When I started my PhD I thought my topic is so brand new, there is hardly anything out there I can read. Well, that was a bit blund.
There is loads of grey-literature available – referring to the same pilot projects and problem statements regarding smart cities on a quite generic level. Besides – same applies when I visit conferences! On the academic side there are papers on segment specific solutions from a technological and governmental standpoint. Well, therefore it is true that – so far – I havn’t found literature that exactly covers my approach: looking at Smart Cities from an industry perspective.
Job done? No, by far not – illusion is taken!
Prof. Rob Dekkers of UWS started a seminar (via Skype – quite cool way of educating actually) on “Structured Literature Review” that I visit. Wow! That is a science of its own! And it took the illusion “There is no literature in my area – review done!” Forget it! If you want to bring light to the darkness and don’t have a floodlight by hand start lighting some matches! Sounds like an awfull lot of work!
How to make sure the PhD is finished before retirement?
As I look at the business environment Smart City and its impact on technology providers there are all sorts of topics involved. Never in two lives will I be able to read all the good stuff out there! Especially when I summarize and synthesise all I read. Where shall I start? How do I know what literature is relevant? What if I miss core information? And last but not least: When is it enough?
Well, I learnt that it is key to circle the topic. I need to translate the topic into focussed questions and define parameters, generate keywords. Then conduct search, obtain information, evaluate, draft the hypothesis, redefine parameters, refine keywords, search, obtain, evaluate again…. and keep on circling until I am finally able to nail the topic down.
To quote from the seminar “Clearly framed questions ‘guide much of the review process including strategies for locating and selecting studies or data, for critically appraising their relevance and validity, and for analysing variation among their results’ (Higgins & Green 2008 (Cochrane Handbook))”
So the literature review outlines my point of departure. It is my foundation a) from which I develop own insights and arguments and b) that supports my findings.
But how make I sure that the (academic) reference is relevant?

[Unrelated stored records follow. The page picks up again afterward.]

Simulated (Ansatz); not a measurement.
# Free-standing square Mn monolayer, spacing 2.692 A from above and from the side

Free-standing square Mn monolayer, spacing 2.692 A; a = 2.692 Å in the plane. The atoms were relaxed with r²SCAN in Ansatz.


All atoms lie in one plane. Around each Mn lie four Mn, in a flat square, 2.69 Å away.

So far I thought reading textbooks is a reliable source of information. Too blund again…
Content acknowledged by others an of course state-of-the-art is one thing to look at. Structure is the other but credibility is key! I learnt, that chapters edited books are more trustworthy than textbooks. The chapters are nearly as much peer-reviewed as academic papers.
So I focus now on publications in journals, chapter edited books, monographs, reports by really recognized institutions.
Where to find relevant and trustworthy literature?
Well, as much as I love google, definitely not there. I was also a fan of Springer Link, but just learnt to be aware that this source might not cover all relevant information.
So I will familiarize myself with Google Scholar, Scopus and ABI-Inform now.
As the search output will probably still be huge I was quite impressed to learn about lists that rank journals according to relevance. Great!
We also learnt about search techniques… but that will be topic for another post 😉
I think the “Delphi Survey” could be a helpful method for my approach. Let’s see!